3 tech trends for an autonomous future, part 3: The rise of blockchain and smart contracts

William Samedy
3 min readDec 16, 2018

--

Photo by Bernard Hermant

In this series, we have been exploring three major technological trends that are converging toward a future where autonomous tech is widely adopted in organizations. Previously, we discussed the implications of the law of acceleration, or Moore’s Law, and the rise of ubiquitous computing. In this post we will cover the final trend, the rise of smart contracts and blockchain technology, and how the two combined will have a transformative impact.

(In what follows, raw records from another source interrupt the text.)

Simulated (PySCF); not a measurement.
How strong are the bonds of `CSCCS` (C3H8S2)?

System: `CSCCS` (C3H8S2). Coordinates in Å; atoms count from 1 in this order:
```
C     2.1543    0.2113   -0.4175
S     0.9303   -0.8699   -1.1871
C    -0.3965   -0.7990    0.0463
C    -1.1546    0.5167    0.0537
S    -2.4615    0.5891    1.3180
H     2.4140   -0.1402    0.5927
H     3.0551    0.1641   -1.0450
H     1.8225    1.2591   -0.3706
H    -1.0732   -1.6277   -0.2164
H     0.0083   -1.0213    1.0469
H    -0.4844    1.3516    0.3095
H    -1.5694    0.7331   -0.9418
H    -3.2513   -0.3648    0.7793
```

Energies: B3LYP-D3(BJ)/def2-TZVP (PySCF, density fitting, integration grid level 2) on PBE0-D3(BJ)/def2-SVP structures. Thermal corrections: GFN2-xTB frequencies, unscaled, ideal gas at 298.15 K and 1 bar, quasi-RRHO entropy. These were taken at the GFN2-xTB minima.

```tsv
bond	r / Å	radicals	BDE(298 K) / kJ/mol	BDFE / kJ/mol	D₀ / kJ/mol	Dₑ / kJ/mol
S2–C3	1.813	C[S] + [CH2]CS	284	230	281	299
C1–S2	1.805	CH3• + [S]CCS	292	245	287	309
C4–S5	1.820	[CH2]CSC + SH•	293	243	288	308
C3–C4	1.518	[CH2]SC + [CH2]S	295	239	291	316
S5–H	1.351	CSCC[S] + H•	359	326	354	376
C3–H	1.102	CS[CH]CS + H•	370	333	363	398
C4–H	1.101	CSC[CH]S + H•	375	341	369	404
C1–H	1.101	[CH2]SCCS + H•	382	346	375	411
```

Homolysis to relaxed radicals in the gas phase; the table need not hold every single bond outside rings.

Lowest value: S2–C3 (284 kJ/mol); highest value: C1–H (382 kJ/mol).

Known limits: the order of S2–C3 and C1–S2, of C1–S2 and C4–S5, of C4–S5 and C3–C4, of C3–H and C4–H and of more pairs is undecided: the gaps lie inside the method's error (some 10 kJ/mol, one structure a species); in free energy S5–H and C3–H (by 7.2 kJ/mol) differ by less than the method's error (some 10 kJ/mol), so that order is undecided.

The role of any contract is to establish the rules of exchange between parties under certain explicit conditions. Put more simply, a contract represents what we agreed on. Contracts only have value if they are enforceable — if once the contract is signed, what is written and what we agreed on will happen whether we still want it or not. If it’s easy for one of the parties to default without consequences, the contract has less value. When contracts are strongly enforceable, it’s less risky to enter into transactions, leading to increased exchange and economic activity. On the contrary, when contracts are less valuable and can’t guarantee that all of the parties will fulfill their obligations, there is less trust and less incentive to interact.

Traditionally, enforceability of contracts depends on a legal system surrounded by a broader cultural and political environment validating it. So, trust in the system of exchange depends greatly on jurisdiction. Countries that have managed to create and sustain a system that keeps contracts valuable tend to have created more wealth as a result. Since contracts made in those jurisdictions work reasonably fairly for all parties, more and more-valuable transactions are conducted there, and they became geo-magnets of talent and resources.

In the case of smart contracts, what distinguishes them from the traditional kind written on paper is that they are automatically authenticated and self-enforcing through computer code. In the algorithmic trading world, we are used to computer protocols as self-enforced contracts. For example, when you buy a stock electronically on an exchange using a brokerage account, you are essentially transacting self-enforcing proprietary rights written in a computer code. But for that to be possible in the electronic-trading world, there is a whole infrastructure of trustworthy institutions and people with the incentive to check each other, making sure rights and money moved in the right direction and into the right accounts. Now, if smart contacts can break out of these limited specialized contexts like electronic trading and find their way into daily life, this would be huge. Suddenly it would become very cheap to trust anywhere

In order for smart contracts to function outside constrained systems, it must be possible to answer a fundamental question: If a contract is self-enforcing, how can I trust that the person holding it is who they say they are? This needs to be solvable not in a human way in a specific location, like having your dad vouch for you, but anywhere in the analog and the digital worlds using machine language. And that’s where blockchain technology comes into play. Without being byzantine about it, let’s say that applications like Bitcoin have demonstrated workable and elegant solutions to that security problem. That step has shown the way to how one could have the whole system of enforcement attached to each contract and moving around with the contract, independent of geography and jurisdiction.

With smart contracts and blockchain technology combined, soon autonomous machines will be able to enter and get out of contracts by themselves — in the end, it’s just computer code. This will be the basis of B2B relationships between autonomous organizations and can open the door to secure, location-agnostic transactions, where the enforcing system travels with the contract.

When this technology starts to make its way into the interactions that govern our daily lives, it will have a profound and transformative impact on all the contractual levels of society — greater than anything since modern representative democracy, and probably even greater than that.